The Fairview Grange
The Fairview Grange is the oldest Grange in Tillamook County, and was founded in 1895, with 43 charter members. It is the 273rd Grange to be organized in the country. The organizational meeting was held at the Obrist Farm, on Trask River Road about a mile south of the Grange Hall.
The Grange Hall was built in 1916, at a cost of $2000, and was then considered the finest Grange Hall in the state. 100 Grange members attended the dedication.
Built before the advent of microphones, amps and speakers, the Hall was engineered to be acoustically dynamic, allowing speeches and musical presentations to project without a sound system. The Hall has been extensively used for dances, concerts, weddings, markets, and other public gatherings. There is a full service kitchen. The Hall is available for rent.

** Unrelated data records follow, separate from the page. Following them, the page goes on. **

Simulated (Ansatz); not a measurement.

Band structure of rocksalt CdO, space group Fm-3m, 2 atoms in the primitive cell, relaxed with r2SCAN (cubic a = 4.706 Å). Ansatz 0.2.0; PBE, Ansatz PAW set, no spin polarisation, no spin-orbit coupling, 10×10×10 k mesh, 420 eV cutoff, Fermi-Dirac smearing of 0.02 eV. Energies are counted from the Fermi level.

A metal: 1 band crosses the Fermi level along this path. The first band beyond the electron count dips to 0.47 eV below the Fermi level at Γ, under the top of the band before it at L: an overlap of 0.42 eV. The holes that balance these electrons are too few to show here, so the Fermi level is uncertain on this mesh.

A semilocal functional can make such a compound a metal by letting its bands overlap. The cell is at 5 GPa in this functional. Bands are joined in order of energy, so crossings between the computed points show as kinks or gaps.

Today, the Fairview Grange offers periodic community soup and salad suppers, open mics and art shows (the first Saturday of the month), raising funds to maintain and improve the Hall, as well as to support community organizations, including the Wilson River alternative high school.
We cooperate with the Oregon Youth Authority work crew at Camp Tillamook, which is helping us to refurbish the Hall.
Find us on Facebook.
Our Worthy Master: Eric Sappington
The Grange is located at 5520 Third Street, Tillamook, Oregon (east of town, at the corner of Third, Olsen Road, Fairview Road, and Trask River Road).
Dues are $65/year per person.
About the Grange – Patrons of Husbandry
“The Grange came into being in 1867 because of the vision of Oliver Hudson Kelley, a Minnesota farmer and activist. He had long held that farmers, because of their independent and scattered nature, needed a national organization to represent them like unions were beginning to do for industrial workers. (video on origins of the Grange)
“Farmers were at the mercy of merchants for needed farm supplies and for marketing their crops. Railroads and warehouse companies were taking advantage of farmers. Kelley and some of his friends organized the National Grange as a fraternal group similar to the Masonic lodge. The early leaders were responsible for promoting cooperatives, which had the potential of helping farmers economically. National Grange PBS ad
“From its earliest day, Grange lobbying efforts were effective; they remain a primary Grange service to rural America. By championing education, dramatic improvements were made in rural schools. The birth of the Extension Service, Rural Free (mail) Delivery, and the Farm Credit System were largely due to Grange lobbying.
“The Grange at all levels is strictly non-partisan and does not endorse candidates for public office nor contribute to their campaigns. At the national level, the Grange actively lobbies for causes in accord with organizational policy. All policy within the Grange originates at the local level. Thus, the organization remains as one of America’s best examples of democratic, grass-roots activism.
“The primary legislative objective of the Grange is to represent the views of rural residents and the agricultural community. These issues include transportation, farm programs, rural economic development, education, health and safety concerns, and many others. Each year the policies are summarized and published in booklet form.
“Early in its history Grange leaders realized that social interaction was especially important to rural residents. For 140 years Grange halls have existed as community centers where residents gather for educational events, town meetings, dances, potlucks, and entertainment. Junior Grange, 4-H, FFA, Boy Scout, Girl Scout and other youth groups have thrived because of Grange involvement. Each year tens of thousands of Grange members give back to their community by participating in numerous service projects.”
—Oregon State Grange (http://orgrange.org)
In essentials, unity; in non essentials, liberty; in all things, charity.